It's been a great year for prospective SSD shoppers as prices are finally becoming more practical for system builders and consumers alike. Scrolling through our reviews from last year, most of the higher capacity models were prohibitively expensive for "mainstream" enthusiasts.

The OCZ Vertex 3 240GB was $500 ($2.08/GB) when it arrived last spring, while the Crucial m4 256GB appeared around the same time for $1.95 per gigabyte and Samsung's 830 Series debuted later in the year for around $1.66 per gigabyte.

By mid 2012, SSD prices fell through the floor, costing approximately half as much as last year.

Granted, that's still nowhere near as economical as standard hard drives, so companies have continued to offer affordable solutions in addition to their high-end series to drive sale volumes. Such is the case with OCZ and the Agility 4, a budget-minded counterpart to the Vertex 4 that employs cheaper NAND flash memory.

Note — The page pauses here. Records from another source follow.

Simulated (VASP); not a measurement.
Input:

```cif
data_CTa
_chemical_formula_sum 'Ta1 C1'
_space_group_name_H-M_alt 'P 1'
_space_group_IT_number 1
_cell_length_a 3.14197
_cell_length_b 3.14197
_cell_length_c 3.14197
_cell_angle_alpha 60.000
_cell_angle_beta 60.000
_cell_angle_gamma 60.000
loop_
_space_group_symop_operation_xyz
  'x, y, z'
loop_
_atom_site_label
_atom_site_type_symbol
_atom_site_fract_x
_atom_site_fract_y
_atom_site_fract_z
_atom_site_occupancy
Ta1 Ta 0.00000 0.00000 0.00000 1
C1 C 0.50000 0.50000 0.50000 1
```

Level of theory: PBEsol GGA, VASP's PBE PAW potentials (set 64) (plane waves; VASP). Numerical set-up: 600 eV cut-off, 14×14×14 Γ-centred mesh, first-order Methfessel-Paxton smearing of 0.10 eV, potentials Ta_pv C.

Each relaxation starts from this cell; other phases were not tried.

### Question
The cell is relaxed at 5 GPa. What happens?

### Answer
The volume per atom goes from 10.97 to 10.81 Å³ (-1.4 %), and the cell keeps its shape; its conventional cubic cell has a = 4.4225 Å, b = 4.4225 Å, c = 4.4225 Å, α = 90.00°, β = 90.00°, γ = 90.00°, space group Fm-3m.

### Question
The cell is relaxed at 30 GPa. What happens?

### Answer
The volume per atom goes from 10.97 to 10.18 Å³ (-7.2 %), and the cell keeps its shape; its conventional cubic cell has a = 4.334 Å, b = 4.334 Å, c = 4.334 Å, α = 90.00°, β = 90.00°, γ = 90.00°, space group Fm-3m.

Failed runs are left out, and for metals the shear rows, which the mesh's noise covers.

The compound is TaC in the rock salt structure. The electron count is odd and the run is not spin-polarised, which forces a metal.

In similar fashion we recently saw the arrival of the Crucial v4 series. Compared to the m4 series, the v4 has a different controller and memory, and it's not SATA 6Gb/s-complaint, which significantly reduces its peak read and write performance. So in this particular case, the v4 isn't precisely a neutered version of Crucial's flagship drive.

With both the Agility 4 and Crucial's v4 priced at just under $200 for 256GB models, it seems we have the makings of a value-driven shootout...

OCZ Agility 4 Series

First, let's take a closer look at the Agility 4, as I am sure many of you are familiar with its big brother. Like the Vertex 4, the Agility 4 is available in 64GB, 128GB, 256GB and 512GB capacities.

The performance of the smaller 64GB and 128GB models is slower than the 256GB and 512GB versions. For example, the 64GB model features a read/write throughput of 300/200MB/s, while the 128GB model is much faster at 420/300MB/s.

Even so, when compared to the 560MB/s read performance of the 128GB, 256GB and 512GB Vertex 4 drives, the Agility 4 series is at least 25% slower on paper because it uses asynchronous memory instead of synchronous. The cheaper unit also has a modified DRAM cache. Instead of two Micron DDR3-800 512MB chips for a DRAM cache capacity of 1GB, the Agility 4 has a pair of smaller Hynix DDR3-1333 256MB cache chips, for a total capacity of 512MB.

Besides those changes, the Agility 4 and Vertex 4 are virtually indistinguishable, featuring the same Indilinx Everest 2 IDX400M00-BC controller on an identical-looking PCB.

The Agility 4 includes features that are purportedly unique to the Indilinx controller, including latency reduction technology to enhance system responsiveness and enable instant-on boot-ups (OCZ says access times are as low as 0.02ms), and a "Fast Boot" technology that supposedly delivers speedier boot times compared to existing SSDs. Couple that with no data compression limitations as in SandForce drives and you can expect better performance with certain operations involving media files and the like.

There's also the proprietary NDurance 2.0 technology which increases the lifespan of the NAND flash memory by as much as two times, from the 3,000-5,000 PE write cycles currently seen on 20nm NAND drives, back to the 6,000-10,000 range we saw with 30nm NAND.

Despite NDurance 2.0, OCZ has only given the Agility 4 a MTBF (Mean Time Between Failure) rating of two million hours, identical to the Vertex 4. Regardless, the Agility 4 carries a respectable three-year warranty, which is also backed by toll-free tech support and 24-hour Web support on the OCZ forum.